[RFC] hwloc: Add support for exporting latency, bandwidth topology through calibration

From: Chengchang Tang
Date: Wed Dec 01 2021 - 04:45:23 EST


Currently, hwloc can export hardware and network locality for applications to obtain and set their affinity. However, in many scenarios, the information provided by the topology is not enough, for example, it cannot reflect the actual memory latency and bandwidth data between different schedule domain. We hope to provide more detailed and precise information of HW capabilities in hwloc by adding several new calibration tools, so that application can achieve a more refined design to achieve higher performance and fully tap the capabilities of the HW.

We mainly focus on exposing memory/bus bandwidth, cache coherence/bus communication latency etc to users. Those topology information has neither standard ACPI nor dts interface to export, but they can be beneficial of user applications. Some examples,
1. the memory bandwidth while we spread tasks between multiple clusters vs. gather them in one cluster
2. the memory bandwidth while we spread tasks between multiple NUMA nodes vs. gather them in one NUMA
3. the cache synchronization latency while we spread tasks between multiple clusters vs. gather them in one cluster
4. the cache synchronization latency while we spread tasks between multiple NUMA nodes vs. gather them in one NUMA node
5. bus bandwidth and congestion in complex topology, for example, for the below topology
node 1 - node0 - node2 - node3
the bus between node0 and node2 might become bottleneck as the communications between node1 and node3 also depend on it.
numa distance can't describe this kind of complex bus topology at all.
6. I/O bandwidth and latency while we access I/O devices such as accelerators, networks, storages from the NUMA node which devices belong to vs. from different NUMA nodes.
...

If possible, we also can export more such as IPC bandwidth and latency(for example, pipe), spinlock/mutex latency etc. Calibration tools will provide these data about different entities at some certain topology levels so that application could select the spreading and gathering strategy of threads according to this data.
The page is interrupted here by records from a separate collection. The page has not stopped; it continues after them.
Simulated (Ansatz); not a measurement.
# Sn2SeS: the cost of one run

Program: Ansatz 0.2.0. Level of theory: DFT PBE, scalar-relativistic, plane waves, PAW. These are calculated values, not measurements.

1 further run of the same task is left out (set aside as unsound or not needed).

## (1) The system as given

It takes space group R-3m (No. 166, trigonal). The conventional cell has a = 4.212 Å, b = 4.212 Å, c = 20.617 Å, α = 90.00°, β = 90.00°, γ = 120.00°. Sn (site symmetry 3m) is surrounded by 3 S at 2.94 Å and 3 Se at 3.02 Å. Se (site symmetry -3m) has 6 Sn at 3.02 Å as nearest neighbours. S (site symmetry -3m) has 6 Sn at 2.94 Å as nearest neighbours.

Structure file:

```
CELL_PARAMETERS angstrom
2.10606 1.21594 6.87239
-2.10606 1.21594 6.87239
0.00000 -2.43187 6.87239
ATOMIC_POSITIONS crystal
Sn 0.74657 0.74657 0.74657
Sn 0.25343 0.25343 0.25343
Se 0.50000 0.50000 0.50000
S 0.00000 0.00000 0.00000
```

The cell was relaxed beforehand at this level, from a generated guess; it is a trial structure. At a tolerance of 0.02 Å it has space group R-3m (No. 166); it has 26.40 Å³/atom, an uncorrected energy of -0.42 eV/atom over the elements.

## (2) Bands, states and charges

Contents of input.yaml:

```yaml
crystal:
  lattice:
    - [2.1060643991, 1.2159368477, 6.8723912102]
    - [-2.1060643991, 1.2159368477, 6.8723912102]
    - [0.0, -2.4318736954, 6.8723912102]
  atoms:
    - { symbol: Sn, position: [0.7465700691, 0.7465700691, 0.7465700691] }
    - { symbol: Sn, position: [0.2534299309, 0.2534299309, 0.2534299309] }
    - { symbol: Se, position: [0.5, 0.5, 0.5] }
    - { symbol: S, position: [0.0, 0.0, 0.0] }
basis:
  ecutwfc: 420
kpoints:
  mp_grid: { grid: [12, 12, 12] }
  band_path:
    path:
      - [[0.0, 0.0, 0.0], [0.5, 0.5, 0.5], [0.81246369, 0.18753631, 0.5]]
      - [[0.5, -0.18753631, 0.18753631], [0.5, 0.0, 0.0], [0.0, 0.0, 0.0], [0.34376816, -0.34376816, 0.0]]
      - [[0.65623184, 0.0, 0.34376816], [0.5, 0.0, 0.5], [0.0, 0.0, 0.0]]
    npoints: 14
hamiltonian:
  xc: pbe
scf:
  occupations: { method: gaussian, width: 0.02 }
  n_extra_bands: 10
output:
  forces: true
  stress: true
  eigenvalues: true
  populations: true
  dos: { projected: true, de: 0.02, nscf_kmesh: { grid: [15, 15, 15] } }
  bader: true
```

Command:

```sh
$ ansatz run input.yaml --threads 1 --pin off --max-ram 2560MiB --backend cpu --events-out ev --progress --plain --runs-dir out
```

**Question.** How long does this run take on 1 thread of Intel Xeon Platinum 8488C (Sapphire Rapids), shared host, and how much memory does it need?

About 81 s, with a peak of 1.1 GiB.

The design of the calibration tool will be similar to netloc. Three steps are required to use the calibration tool.

The first step is to get data about system bandwidth, latency, etc by running some benchmark tests since the standard operating system does not support providing this information. The raw data will be saved in files. This step may need to be performed by a privilege user.

The second step is to convert the original file generated in the previous step into a file in a readable format by the calibration tool. No privileges are required for this step.

In the third step, the application could obtain the calibration information of the system through a C APIs exposed by calibration tool and hwloc commands can be also extended to show these new information. The source of the calibration data is the readable file generated in the second step. E.g. hwloc_get_mem_bandwidth(hwloc_topology_t topology, unsigned idx1, unsigned idx2) could be used to get the memory bandwidth ability between idx1 and idx2 in some topology type.